Monday of the Twenty-ninth Week in Ordinary Time

In 2024 31 billionaires passed away the world over. Most recent deaths of billionaires include Giorgio Armani, the 91-year-old fashion icon, who died in September 2025, and Indian auto parts billionaire Sunjay Kapur who passed away in June 2025 after swallowing a bee during a polo match. He had an internal bee sting. Their deaths brought home the reality that, as the Irish say, “there are no pockets on shrouds.” In other words, “You can’t take it with you.”
Everyday brings us closer to the day when we will die. Even billionaires. This truth is reflected in the parable of the rich fool that we hear from Luke today, who stored up and hoarded his riches without thought of his mortality and that everything is temporary, including life itself.
Generosity was so important in Jesus’ day that it was recognised as worship. Early followers understood their lives as gifts, and they lived generously toward one another. This is especially reflected in the second chapter of Acts (also by Luke): “All who believed were together and had all things in common; they would sell their possessions and goods and distribute the proceeds to all, as any had need. Day by day, as they spent much time together in the temple, they broke bread at home and ate their food with glad and generous hearts . . .”

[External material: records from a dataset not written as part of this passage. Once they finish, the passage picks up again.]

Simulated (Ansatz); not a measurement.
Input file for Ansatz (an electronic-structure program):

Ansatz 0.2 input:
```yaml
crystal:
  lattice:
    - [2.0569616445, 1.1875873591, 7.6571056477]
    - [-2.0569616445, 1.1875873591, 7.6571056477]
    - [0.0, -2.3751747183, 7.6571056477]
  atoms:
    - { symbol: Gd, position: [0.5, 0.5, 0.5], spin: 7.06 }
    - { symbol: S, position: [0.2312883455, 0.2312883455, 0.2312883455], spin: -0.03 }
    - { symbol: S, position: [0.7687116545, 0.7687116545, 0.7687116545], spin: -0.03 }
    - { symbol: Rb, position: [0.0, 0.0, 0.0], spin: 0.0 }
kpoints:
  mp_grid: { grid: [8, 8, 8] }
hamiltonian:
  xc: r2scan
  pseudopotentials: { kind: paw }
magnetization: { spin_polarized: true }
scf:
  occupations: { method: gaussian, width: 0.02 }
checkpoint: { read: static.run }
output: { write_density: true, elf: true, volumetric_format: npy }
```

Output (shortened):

Commenting on the early Christian community, theologian Norman Wirzba provides a helpful delineation between gratitude and generosity, indicating that practicing the former without the latter leaves room for greed to sneak in: “To receive with open hands is also to continue to keep one's hands open so that others can receive from you. Gratitude, in other words, is the sign that the gift has been received, while generosity is the sign that the recipient has been transformed by the gift.”
When you are on your death bed will you say aloud that you’d wish you’d been less generous? Less grateful? Will your shroud have pockets? In the meantime, let us live more gratefully, more generously. You never know when you’ll swallow a bee.